Lt. John Waterton retires, receives William Booth award

During his recent retirement service at territorial headquarters, Lt. John Waterton received the William Booth Award, recognizing spiritual dedication and service to others. Territorial Commander Commissioner Philip Swyers presented the award to the surprised Waterton, who had wondered why he was urged to have all his family members attend the retirement chapel service.

A lifelong Salvationist, Waterton first went to work for the Army 49 1/2 years ago at the Army’s Reliance Bank at International Headquarters in London, beginning what would be a distinguished career in the fields of finance and accounting. After two years, he immigrated to Canada; later he moved to California where he worked for several banks. He was commissioned a Salvation Army officer in 1968 with the Messengers of the Faith Session, and then served for three years as corps officer in Monterey, California.

Waterton returned to the banking world in San Francisco for four years, then moved to Portland, Oregon in 1975 to serve on the divisional staff as cashier and bookkeeper. From 1976-1983 he was Cascade’s divisional finance director, and he served again in that capacity from 1985-1992, after two years as director of finance for the YMCA.

In 1992, he moved to territorial headquarters, where he was territorial auditor from 1992-1997 and director of accounting systems from 1997 to his retirement.

A tireless worker, Waterton’s accomplishments were significant. In the mid-80s, he implemented the Alpha Micro system in the Cascade Division, making this the first division in the U.S. to have fully functional computerized accounting in every corps and institution. Later he designed and implemented centralized payroll for every division in the territory.

Waterton headed the Army’s use of the Microsoft Great Plains Accounting System for the Western Territory, bringing the territory into fully automated, fully integrated accrual accounting. He has served as liaison to territories throughout the world, helping them set up and implement Great Plains, which is now in use in the Central and Southern Territories, New Zealand, Singapore/Malaysia, IHQ, Portugal and Hong Kong.

The money saved by using Great Plains directly benefits those the Army serves.
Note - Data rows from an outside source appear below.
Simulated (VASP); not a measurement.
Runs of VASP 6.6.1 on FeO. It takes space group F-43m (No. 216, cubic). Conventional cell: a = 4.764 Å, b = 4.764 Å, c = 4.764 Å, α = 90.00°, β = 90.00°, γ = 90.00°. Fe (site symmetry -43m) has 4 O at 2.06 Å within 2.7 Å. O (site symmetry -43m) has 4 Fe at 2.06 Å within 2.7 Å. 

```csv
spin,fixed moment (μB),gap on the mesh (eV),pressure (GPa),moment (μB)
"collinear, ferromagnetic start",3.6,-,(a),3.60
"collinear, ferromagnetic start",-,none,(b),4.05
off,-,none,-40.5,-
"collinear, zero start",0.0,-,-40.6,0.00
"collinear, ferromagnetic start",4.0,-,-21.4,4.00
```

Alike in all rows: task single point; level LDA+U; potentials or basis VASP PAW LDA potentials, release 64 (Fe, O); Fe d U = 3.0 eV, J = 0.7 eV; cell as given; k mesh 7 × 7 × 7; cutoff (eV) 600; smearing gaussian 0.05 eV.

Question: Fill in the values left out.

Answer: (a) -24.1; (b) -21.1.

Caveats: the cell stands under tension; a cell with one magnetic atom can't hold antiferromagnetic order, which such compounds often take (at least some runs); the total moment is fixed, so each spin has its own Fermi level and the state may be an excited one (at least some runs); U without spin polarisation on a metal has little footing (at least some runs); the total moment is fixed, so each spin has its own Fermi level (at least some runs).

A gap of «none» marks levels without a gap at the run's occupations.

Because of his vision and untiring efforts in implementing Great Plains and in serving as liaison to other territories, The Salvation Army Western Territory was recognized in March 2003 at the Microsoft Business Solutions Conference with their annual Pinnacle Award for Overall Excellence, largely because of Waterton’s work and his relationships with vendors and consultants.

All who spoke at his retirement mentioned his energy and tirelessness, but “his great love is the word of God—he’s lived it and taught it,” said Commissioner Patricia Swyers. “He works to make jobs easier for others, as if all were his sisters and brothers.” His commitment to his work reflects his commitment to advancing God’s kingdom.

Lt. Col. Kurt Burger described Waterton as one who can see the details but not lose sight of the big picture—he sees how changes impact the territory, not just a specific location. He also credited Waterton’s ability to learn and to change, and noted how this ability has benefited the Western Territory. Before Swyers presented Waterton with the William Booth award, Burger stated, “The Western Territory’s prominent position in Information Technology and Finance are due in large part to the work of John Waterton.”

Commissioner Bill Luttrell presented the retirement certificate, and Major Katherine Wood presented special music, reflecting on the service of Lt. John Waterton.

His family, friends and associates expect that in retirement, John will continue working hard to serve God.